Roberto Renò

Discrete-Time Volatility Forecasting With Persistent Leverage Effect and the Link With Continuous-Time Volatility Modeling

We first propose a reduced-form model in discrete time for S&P 500 volatility showing that the forecasting performance can be significantly improved by introducing a persistent leverage effect with a long-range dependence similar to that of volatility itself. We also find a strongly significant positive impact of lagged jumps on volatility, which however is absorbed more quickly. We then estimate continuous-time stochastic volatility models that are able to reproduce the statistical features captured by the discrete-time model. We show that a single-factor model driven by a fractional Brownian motion is unable to reproduce the volatility dynamics observed in the data, while a multifactor Markovian model fully replicates the persistence of both volatility and leverage effect. The impact of jumps can be associated with a common jump component in price and volatility. This article has online supplementary materials.

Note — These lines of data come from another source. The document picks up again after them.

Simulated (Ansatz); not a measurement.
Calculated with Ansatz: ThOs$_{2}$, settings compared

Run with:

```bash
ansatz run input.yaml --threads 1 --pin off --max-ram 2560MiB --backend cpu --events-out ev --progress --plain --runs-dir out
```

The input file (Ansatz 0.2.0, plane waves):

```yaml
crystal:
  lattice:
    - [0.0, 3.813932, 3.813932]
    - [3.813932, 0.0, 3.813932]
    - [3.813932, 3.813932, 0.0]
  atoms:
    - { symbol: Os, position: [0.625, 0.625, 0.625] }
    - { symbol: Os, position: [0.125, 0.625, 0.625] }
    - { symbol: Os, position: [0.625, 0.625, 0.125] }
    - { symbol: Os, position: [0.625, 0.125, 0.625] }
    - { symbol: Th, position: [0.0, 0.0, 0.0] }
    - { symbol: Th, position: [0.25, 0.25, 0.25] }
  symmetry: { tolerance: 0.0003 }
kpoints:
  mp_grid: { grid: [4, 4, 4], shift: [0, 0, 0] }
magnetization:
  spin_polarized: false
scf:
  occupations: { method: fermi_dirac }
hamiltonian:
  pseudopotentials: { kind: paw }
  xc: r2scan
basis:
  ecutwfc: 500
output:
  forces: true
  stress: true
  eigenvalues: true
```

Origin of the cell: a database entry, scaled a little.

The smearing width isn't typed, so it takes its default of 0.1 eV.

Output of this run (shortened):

On measuring volatility and the GARCH forecasting performance

Abstract We apply a new algorithm based on Fourier analysis to compute the volatility of a diffusion process. By using simulations of the continuous-time GARCH model, we show that our method performs well in computing integrated volatility. We show that linear interpolation of high frequency observations induces a downward bias in estimating integrated volatility. By measuring ex post volatility with our method, we find that the forecasting performance of the GARCH model is improved with respect to what is established when classical methods are employed. These results are confirmed by the analysis of exchange rate high frequency time series.

On measuring volatility of diffusion processes with high frequency data

Abstract We analyze a recently proposed method to estimate the volatility of a diffusion process with high frequency data. The method is based on Fourier analysis, all observations are included in the computation without any data manipulation. By Monte Carlo experiments, we evaluate its performance in measuring volatility under the assumption that the asset price evolves according to models belonging to the SR-SARV(1) class, which includes GARCH(1, 1) as a particular case. We compare the performance of the method to that associated with the cumulative squared intraday returns. The forecasting capability of the models is also evaluated.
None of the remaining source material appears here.